Dragi Kamen | |
Author: | Mijo Mirković (Mate Balota) |
Country: | Yugoslavia |
Language: | Čakavian |
Genre: | Poetry |
Release Date: | 1938 |
Pages: | 83 |
Oclc: | 637876642 |
Dragi Kamen ("Dear Rock," or "Precious stone") is a collection of poems by Croatian author Mijo Mirković, better known by his pen name Mate Balota. Mirković published this book under that pen name.
Mirković was an economist, who published several academic books on economy. He was a professor at the Faculty of Economics in Zagreb until his death, although at the time when he published this work he was employed at the Subotica Law School. Beside his work on economy, Mirković also wrote poetry, as well as one novel (Tijesna zemlja). Published for the first time in 1938 in Zagreb, the book owes its name to the 1931 poem.[1]
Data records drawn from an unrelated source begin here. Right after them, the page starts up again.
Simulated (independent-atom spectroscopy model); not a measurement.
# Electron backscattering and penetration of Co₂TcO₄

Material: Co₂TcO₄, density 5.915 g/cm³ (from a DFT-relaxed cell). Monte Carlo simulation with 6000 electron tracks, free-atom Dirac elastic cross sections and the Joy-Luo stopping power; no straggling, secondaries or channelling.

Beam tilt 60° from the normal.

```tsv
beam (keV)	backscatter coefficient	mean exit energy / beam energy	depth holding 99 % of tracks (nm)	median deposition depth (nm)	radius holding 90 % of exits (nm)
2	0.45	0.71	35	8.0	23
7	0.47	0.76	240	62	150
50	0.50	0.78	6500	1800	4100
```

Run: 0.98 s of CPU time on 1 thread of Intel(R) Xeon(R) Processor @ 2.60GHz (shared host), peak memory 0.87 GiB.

The poems that compose this collection have been said to "bring to life events and feelings of the lives of [the Istrian people], their happy and (mostly) sad and tragic moments, their struggle for survival." The older reader relates to the poem because they describe life as it used be or their parents told them it was, with its happy notes and all the hardships and tragic moments.[2] The poems, "with a native theme and a strong social tone and a nostalgic experience of Istria" became a cult book among Istrian Croats,[3] with the book dubbed "the most Istrian of all books" at the time it was first published.[2]
The poem My Mother (Moja mati) was included in the anthology Poeti croati moderni (Garzanti, 1942), edited by Luigi Salvini.[4]
The conference honouring Balota Susreti na dragom kamenu (literally, "Encounters on a Precious Stone"), owes its name to this book.[1] [5]
The first edition had a problem in that the poems were not accentuated, although they sound natural if read in the Rakalj dialect, according to its accentual rules. Following editions were accentuated.[6]